Did you really say your kid wants to teach sailing? Smart idea: sunshine, fresh air, responsibility. “It’s a great job, like nothing else you will ever do,” says young Cassidy Lynch, who has taught in five programs from Seattle to San Francisco.
But there’s a conversation we have to launch now, not later, and it’s not about your kid, exactly. It’s about what is difficult when it comes to sail training in America. Getting ready to write, I spoke with a heap of people. Coaches, commodores, what have you. Pro forma, I contacted Gowrie Group, which offers insurance through US Sailing to clubs and community sailing. There I found myself engaged with the company’s Whitney Peterson, but what I took away was the moment when Peterson jumped topic to say she runs a summer program on Long Island Sound and, “I’m looking for two more instructors. Do you have anyone? It’s so hard to find qualified people.”
Time was, you qualified to teach sailing if somebody said, “You’re hired.” Today, supply and demand are upside down. Peterson again: “It used to be that ‘every’ kid who sailed in college taught sailing in the summer. Now they’re likely to take an intern job instead.”
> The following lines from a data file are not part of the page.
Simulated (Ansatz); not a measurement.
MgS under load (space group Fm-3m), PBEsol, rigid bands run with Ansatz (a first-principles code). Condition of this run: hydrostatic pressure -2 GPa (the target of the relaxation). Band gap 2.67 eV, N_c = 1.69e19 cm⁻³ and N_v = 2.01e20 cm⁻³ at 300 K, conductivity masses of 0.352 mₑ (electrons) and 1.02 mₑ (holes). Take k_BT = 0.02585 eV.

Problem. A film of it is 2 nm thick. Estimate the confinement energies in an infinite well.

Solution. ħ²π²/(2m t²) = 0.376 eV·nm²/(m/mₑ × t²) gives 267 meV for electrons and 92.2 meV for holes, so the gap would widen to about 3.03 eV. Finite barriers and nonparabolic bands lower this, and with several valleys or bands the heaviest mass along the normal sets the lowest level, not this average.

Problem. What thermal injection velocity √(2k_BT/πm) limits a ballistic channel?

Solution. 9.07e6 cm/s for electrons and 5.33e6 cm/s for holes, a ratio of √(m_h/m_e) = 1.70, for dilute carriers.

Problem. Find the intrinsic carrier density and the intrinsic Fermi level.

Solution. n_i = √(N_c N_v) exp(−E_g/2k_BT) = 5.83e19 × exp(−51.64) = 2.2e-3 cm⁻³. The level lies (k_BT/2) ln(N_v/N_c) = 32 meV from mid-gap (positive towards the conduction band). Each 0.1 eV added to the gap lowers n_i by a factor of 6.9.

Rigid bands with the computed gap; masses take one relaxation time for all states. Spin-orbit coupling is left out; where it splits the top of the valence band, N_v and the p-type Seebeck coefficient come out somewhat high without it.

Define “qualified.” Your kid’s a bang-up sailor with a good head on her shoulders, but can she drive a powerboat? Not just leave the dock and return. Can she hover in wind and current in company with a capsized dinghy and hold position clear of children in the water?
For young people who want to teach sailing, powerboat handling is the number one fail. It’s also the hardest obstacle to bridge. That is the conversation we need to be having.
I can remember a time at my club when we’d hand an adolescent the keys to the junior van and expect him (always a him) to tow six Lasers 300 miles to a weekend regatta and get back with most of them. I remember a time when any willing body could leave the dock in a Boston Whaler with anchors and inflatable marks. That was then; this is now. For good reason, the United States is far down a path toward standardizing sailing instruction and controlling liabilities — or trying to — and yes, sometimes it seems we’re not far from absurdly demanding waivers acknowledging that kids might get splinters from a wooden dock. “There’s a cultural shift,” observes Stanford coach John Vandemoer. “Where I grew up, every kid ran around in a 13-foot Whaler, but access is more and more restricted. Not many kids now have the opportunity to become proficient.”
Here’s a little housekeeping: US Sailing certifies instructor trainers who then train would-be instructors at levels starting with Level 1, mostly college kids, age 16 minimum. At fully developed programs, Level 1’s teach under supervision. Most of our youngest sailors spend a lot of time learning from Level 1’s, and I’ve been on the water with impressive, levelheaded Level 1’s holding things together in a state of triage with never less than two things going wrong around them at once. But Level 1 instructors either move on to other things as they mature, or they move up to higher levels of coaching, so there is a never-ending need for new blood.
To feed the need, many Level 1 courses happen at the beginning of summer, the problem being that the kids already have jobs lined up, the programs need them on the water “tomorrow,” and the pressure is on to get them out there. The Level 1 curriculum runs four days. It includes an evaluation of powerboat-handling skills — but it does not teach those powerboat-handling skills — and it includes a “Points of Improvement” provision. Where skills are lacking, the student has 60 days to retest without starting the course from scratch, but to an administrator, what does this mean? Peterson says, “We’re not engaged to teach, so I’m probably not hiring that kid.”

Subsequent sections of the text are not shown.